Privacy Policy and Terms of Use for Websites

When operating a business online, you are required by law to prepare several legal documents. These documents (a privacy policy, website terms, and sales/business terms and conditions) inform visitors to your website of their rights and responsibilities, protect your website and intellectual property, and fulfill your legal obligations.

  • Website terms – A set of rules for visitors to your website. Describes what visitors may or may not do, and protects you from liability through the inclusion of a disclaimer.
  • Privacy policy – A legal requirement under the Australian Privacy Principles, and the Commonwealth Privacy Act 1988. A website’s privacy policy states how your business will store and manage the personal information of visitors/clients.
  • Sales/ Business terms and conditions – Addresses consumer law requirements relevant to your business and helps to protect you from liability.

The website terms and privacy policy apply to each visitor and/or customer that accesses your website. More detailed information on each of these documents may be found under the headings below.

The Australian Privacy Principles and your website’s Privacy Policy

A Privacy Policy is required for any website that uses/collects personal information. The Australian Privacy Principles, or APPs, contain several mandatory requirements that may also be found under Schedule 1 of the Commonwealth Privacy Act 1988. The APPs also outline what constitutes good privacy practice by businesses. Therefore, your website’s privacy policy needs to describe the procedures and practices your business has implemented to ensure it is compliant with the APPs.  It must also describe the types of information being collected, how and why it is used, and whether or not your business will disclose that information to any other parties. Your privacy policy must also state ways in which clients may contact you, unsubscribe, and complain. It is important that your website’s Privacy Policy is compliant with the Privacy Act 1988, as there are heavy penalties, including large fines, for breaching the act. It is recommended that you seek legal advice if you are unsure of your specific privacy obligations. 

Sales/Business Terms and Conditions

If you offer any services or goods for sale on your website, you will be required to draft a set of Terms and Conditions specific to your business.

  • These Terms and Conditions must describe the services or products that you offer, and the way that they are delivered.
  • This document must also list payment terms, including any interest you may charge, or if you reserve the right to hire a debt collector or solicitor should circumstances require you to enforce these terms.
  • It must also list mandatory consumer guarantees that exist under consumer law, such as a refund policy.
  • Website Terms and Conditions should also describe the business’ dispute resolution procedure in order to reduce the potential risk of being taken to court should a dispute occur.
  • Limitations and disclaimers on your liability should also be included in this document, in order to protect your lawful interests.
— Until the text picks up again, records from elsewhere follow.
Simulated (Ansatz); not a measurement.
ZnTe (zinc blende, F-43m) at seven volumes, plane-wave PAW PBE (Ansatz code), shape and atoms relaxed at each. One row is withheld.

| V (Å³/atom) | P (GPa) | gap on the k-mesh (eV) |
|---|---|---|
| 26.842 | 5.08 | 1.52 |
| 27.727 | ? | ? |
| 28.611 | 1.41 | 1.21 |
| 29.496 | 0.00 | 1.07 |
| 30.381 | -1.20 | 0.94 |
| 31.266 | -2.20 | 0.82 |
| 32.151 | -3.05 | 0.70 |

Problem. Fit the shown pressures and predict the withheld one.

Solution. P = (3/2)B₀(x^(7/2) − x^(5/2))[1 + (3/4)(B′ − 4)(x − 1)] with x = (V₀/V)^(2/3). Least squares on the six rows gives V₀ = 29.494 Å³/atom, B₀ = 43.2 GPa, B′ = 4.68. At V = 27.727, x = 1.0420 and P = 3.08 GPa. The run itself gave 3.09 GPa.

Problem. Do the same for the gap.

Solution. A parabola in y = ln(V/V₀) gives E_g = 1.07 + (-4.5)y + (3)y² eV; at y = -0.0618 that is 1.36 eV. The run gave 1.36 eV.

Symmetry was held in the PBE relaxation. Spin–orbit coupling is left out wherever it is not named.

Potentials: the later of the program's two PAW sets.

For the purposes of Australian consumer law, there are three types of online business. Each type has different requirements regarding the Business Terms and Conditions they are required to implement:

Service Business – Client Agreement

A Client Agreement is legally required for any business that sells services. This Client Agreement describes the services provided by the business, including how they are delivered, with regard to the obligations of both business and client. You may refer clients to the Agreement should any dispute occur over the delivery of services.

Shop/ E-Commerce – Sales Terms and Conditions

Important details regarding the sale of goods are located in the Sales Terms and Conditions. Such details include refund/exchange policy, and procedures carried out by the business to ensure that its operations comply with Australian consumer law. A well-drafted set of Sales Terms and Conditions can prevent customers from initiating some legal claims against a business; ensuring disputes are resolved quickly and efficiently.

Marketplace – Marketplace Terms and Conditions

Online marketplaces are growing in popularity as a way to do buy and sell products and services. Online marketplaces require comprehensive and detailed terms and conditions in order to ensure users conduct business in a lawful and desirable way when using the site. Marketplace Terms and Conditions must also define the legal relationships between parties using the site, as well as the management of intellectual property and the obligations of users and of the business itself.

Website Terms of Use

This document lists ways in which users are expected to conduct themselves when accessing a website. This ensures that intellectual property in the form of a business’ web content is protected, as a Website Terms of Use can include a copyright statement for the website. This document also reduces liability for the business by clearly outlining the manner in which the website is designed to be used, and what constitutes unacceptable use.

Website Disclaimers

Website disclaimers relate specifically to legal liability, therefore they differ from the more general Website Terms and Conditions, which encompass relationship obligations, business procedures etc.

Acceptable Use Policy

An acceptable use policy, or AUP, is a legal document that defines the practices and constraints that a user must agree to if they which to access a corporate network. It is common for businesses to require employees or clients to sign an acceptable use policy before being given login credentials or a network ID

Contact LGM Advisors today and talk to us about your privacy policy and your terms of use on (03) 9832 0608 or by email at marketing@lgmadvisors.com.au.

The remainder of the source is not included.